What is the minimum distance she can be from the waterfall?

[kmikias]

Hi.
I have question for you guys...i tryed but i couldn't
here is the question.

1.A salmon is swimming upstream to return to its birthplace in order to mate.along the way,she encounters a small waterfall 0.8m tall.she jumps out of the water with a velocity of 5m/s.

A) what is the minimum distance she can be from the waterfall?
B)At what angle must she leave the water?

Here is what i did
here velocity is 5m/s and vertical distnce will be 0.8m and gravity will be 9.8

I use verrtical and horizontal formula which is
y=vt+1/2gt^2
and X=vt

here is where i couldn't solve
how can i find velocity of y and x without knowing the angle .
i know velocity of y=sin(angle) *5m/s
X=cos(angle)5m/s
AND i don't even have the time

thanks.

 

[Almanzo]

To jump to a certain height, she must start out with a certain kinetic energy, equal to the potential energy she will have on reaching that height. Her mass is unimportant, because if (1/2)mv² = mgh, then (1/2)v² = gh

Happily, the kinetic energy for vertical and horizontal motion add, by Pythagoras.
v_x²+v_y²=v².

So you calculate the total energy, and you calculate the fraction of that energy needed to reach the desired height, and the square root of that fraction will be the sine of the angle she must jump. The square root of the fraction not needed will be the cosine. The square root of their quotient will be the tangent.

5 m/s squared and halved gives 12.5 m²/s².
0.8 m height times 10 m/s² (the acceleration of gravity) gives 8 m²/s².

So the fraction needed is 16/25, the fraction not needed is therefore 9/25.
The sine is 4/5, the cosine is 3/5, the tangent is 4/3. From this the angle can be found in a table.

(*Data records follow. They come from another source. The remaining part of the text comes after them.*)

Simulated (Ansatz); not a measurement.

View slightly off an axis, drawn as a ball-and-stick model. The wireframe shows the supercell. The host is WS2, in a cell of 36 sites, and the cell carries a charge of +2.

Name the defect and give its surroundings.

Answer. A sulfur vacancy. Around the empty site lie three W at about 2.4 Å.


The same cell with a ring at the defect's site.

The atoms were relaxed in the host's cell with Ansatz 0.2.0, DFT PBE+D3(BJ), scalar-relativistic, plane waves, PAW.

If a gravity of 9.81 m/s² is to be used, things become more complex, but essentially similar.

If she is just clearing the fall her mean vertical speed will be half her initial vertical speed. Her vertical speed has linearly decreased to zero from start to end. So she will reach the height in twice the time she would need to reach it if no gravity existed. From this we see that the horizontal distance covered in that time will be twice the cotangent multiplied by the height. The cotangent is 3/4, twice that is 3/2, and the maximum distance is 1.2 meter.